KEY FLOOD INSURANCE TOPICS
A wide range of topics are pertinent to the NFIP’s current challenges. Chapter 3 focuses on key flood insurance topics, which include the following:
- Participating Communities. Many different types of communities participate in the NFIP. Some communities have thousands of policies-in-force, while others have only a few, which suggest that one size does not fit all and that CBFI should allow for various approaches.
- Takeup Rates. Low takeup rates for NFIP insurance policies, and low rates of policy retention.
- Community Involvement in Flood Insurance. Municipal governments do not write NFIP policies. They are, however, involved in floodplain management and mitigation activities that may impact flood insurance premiums.
- Communication of Flood Risk. Informed property owners are often well positioned to manage flood risk, which includes the flood insurance purchase decision. FEMA has spent considerable effort, with measurable success, in communicating flood risk at the individual and community levels.
- Flood Insurance Pricing. Pricing in the NFIP differs from insurance pricing in the private sector. If discounted or subsidized policyholders had to pay risk-based premiums, then policyholders may be more motivated to engage community officials to undertake measures to reduce flood exposure, thereby reducing flood insurance premiums.
- Socioeconomic Factors. Because increasing takeup rates is a goal of the NFIP, it would be helpful if nonfinancial and intuitive thinking be considered. Movement toward full-risk premiums in a community could significantly affect real estate and local tax base. Socioeconomic factors are not limited to private property within a community; other important considerations include public infrastructure and the environment.
RATIONALE AND JUSTIFICATION FOR COMMUNITY-BASED FLOOD INSURANCE
The committee developed a conceptual rationale for CBFI (Chapter 4) that helps to identify where CBFI might be desirable, and where it may not. The Coase Theorem, developed in the economics field, holds that where parties—both individuals and groups—account for all costs and benefits, markets are functional, information is freely and widely available, transactions costs are zero, and economically efficient outcomes are reached irrespective of with whom the property rights are vested. If the collective economic interests of communities and residents fully coincide and are fully accounted for, the outcomes of a flood insurance purchase decision do not rely upon which party—communities or residents—bears responsibility for insurance.
In considering practical applications of the Coase Theorem to flood insurance, there are at least eight reasons (see further details in Chapter 4) to explain why a “Proposition of Responsibility of Insurance is Irrelevant” may fail to hold. Two of these reasons are free riding—when some or all residents do not buy insurance because they expect disaster relief to provide adequate post-flood aid—and externalities—when self-interested parties fail to account for all of the impacts, when deciding to buy or not buy insurance. These reasons help guide the identification of circumstances when CBFI may be superior or inferior. Choosing the CBFI option requires confidence that insuring at the community level will work better than at the individual level.

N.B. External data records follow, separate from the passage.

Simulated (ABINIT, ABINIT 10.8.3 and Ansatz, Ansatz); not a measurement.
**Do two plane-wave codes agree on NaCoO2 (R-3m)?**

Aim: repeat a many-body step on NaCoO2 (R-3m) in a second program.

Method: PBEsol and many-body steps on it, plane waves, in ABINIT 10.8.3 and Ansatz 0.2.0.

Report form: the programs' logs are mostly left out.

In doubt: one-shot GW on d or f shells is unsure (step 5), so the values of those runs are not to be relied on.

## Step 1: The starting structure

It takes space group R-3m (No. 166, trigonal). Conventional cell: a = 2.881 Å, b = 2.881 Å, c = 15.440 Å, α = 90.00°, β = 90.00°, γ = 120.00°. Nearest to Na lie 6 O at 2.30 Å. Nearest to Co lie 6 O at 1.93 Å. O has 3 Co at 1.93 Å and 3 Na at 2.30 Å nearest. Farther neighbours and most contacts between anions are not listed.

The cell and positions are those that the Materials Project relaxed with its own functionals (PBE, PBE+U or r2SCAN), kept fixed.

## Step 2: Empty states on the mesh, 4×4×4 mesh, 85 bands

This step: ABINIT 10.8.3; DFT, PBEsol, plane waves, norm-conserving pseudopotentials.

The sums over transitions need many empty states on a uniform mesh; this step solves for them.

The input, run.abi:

There are circumstances where CBFI may provide partial solutions to NFIP challenges. Solutions include reducing administrative and transaction costs, increasing takeup rates, and promoting flood mitigation and floodplain management. Even if CBFI does not effectively address these challenges, it could help in certain areas. For example, moving insurance to the community level would likely enhance attention to risk-reduction activities at that level. Under certain circumstances, however, CBFI may be difficult to implement, for example when a community is not interested or lacks the capability to implement CBFI. Successful implementation would likely require communities to enact some land use restrictions, adopt complementary flood risk management measures and raise additional revenue to pay CBFI premiums.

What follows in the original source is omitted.